08 February 2011

First Posted 9 October 2007

My Life In Exile: Day Six

Current mood:crushed


The week-end came and It. Was. Fabulous! The tri-birthday celebration party we were throwing was a major success! So good that when I got to work on Sunday, I had to askwhen we shut the night before. They told me it was at eleven-thirty in the morning, which meant that I had only three and a half hours sleep before starting my shift in the Rail on Sunday night. Ugh! The fact that I was so busy that I didn't even know what time we shut is a very good thing!
Sunday was a slow start but, things went well and we were very busy for the drag show and the strippers. It was a great weekend! I went home and crashed into my usual Coma Monday, totally ignoring the increasing phone calls that were ringing my mobile off the nightstand throughout the day.

Tuesday came.

My gods, Tuesday.

My entire world fell apart on Tuesday. My entire life. My life for the past twenty-seven years. The centre of my life.

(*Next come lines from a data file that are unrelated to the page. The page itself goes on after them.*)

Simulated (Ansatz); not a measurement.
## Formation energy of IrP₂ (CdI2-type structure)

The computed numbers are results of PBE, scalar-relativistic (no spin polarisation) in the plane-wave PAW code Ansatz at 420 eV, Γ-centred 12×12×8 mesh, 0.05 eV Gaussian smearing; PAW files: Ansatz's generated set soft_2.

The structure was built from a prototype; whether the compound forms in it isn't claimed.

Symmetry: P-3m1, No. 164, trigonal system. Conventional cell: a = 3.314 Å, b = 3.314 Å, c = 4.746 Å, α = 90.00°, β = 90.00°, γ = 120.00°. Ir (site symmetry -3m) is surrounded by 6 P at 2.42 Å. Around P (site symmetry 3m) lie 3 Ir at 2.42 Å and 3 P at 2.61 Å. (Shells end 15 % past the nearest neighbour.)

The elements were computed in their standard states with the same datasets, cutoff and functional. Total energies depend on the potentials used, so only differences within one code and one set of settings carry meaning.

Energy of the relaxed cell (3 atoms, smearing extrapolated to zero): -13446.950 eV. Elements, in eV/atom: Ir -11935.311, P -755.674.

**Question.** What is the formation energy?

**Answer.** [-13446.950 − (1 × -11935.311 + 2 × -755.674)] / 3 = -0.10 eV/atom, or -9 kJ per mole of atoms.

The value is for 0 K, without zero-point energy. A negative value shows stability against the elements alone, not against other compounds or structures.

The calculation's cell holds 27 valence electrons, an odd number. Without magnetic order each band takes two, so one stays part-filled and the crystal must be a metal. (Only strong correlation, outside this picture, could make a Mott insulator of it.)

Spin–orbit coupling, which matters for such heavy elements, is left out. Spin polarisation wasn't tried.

The incessant phone calls and messages (twenty-three messages, sixty-three missed calls) were a clue that something was amiss. Something big. Something HUGE! But the first voicemail, from the club's office manager, was a nice call thanking me for letting her know that the employee paycheck sign-out book was missing. That was it. So far, so good.

The next message buckled myknees. It was Miss Patti telling me that, as she was speaking, they were boarding up the club. My club. My world. I literally fell to the floor. The next message was from Miss Tene telling me to ring her, NOW! I couldn't listen to the rest of them, I just rang Tene and she told me...told me...

Oh my gods, it's so hard to write this next sentence. I still am in total shock.

She told they shut the club for good. The ENTIRE complex. Everything.

I don't know how I didn't just pop a blood vessel in my head right at that moment. The next thing I knew, I was dressed and walking on the boardwalk, all I had were fifties and hundreds in my bloody wallet (I said it was a great weekend) and I couldn't get a jitney, which won't break anything over a twenty. I was on my mobile the whole way, talking to everyone, my GM, the office manager, Miss Patti, Miss Tene, EVERYONE!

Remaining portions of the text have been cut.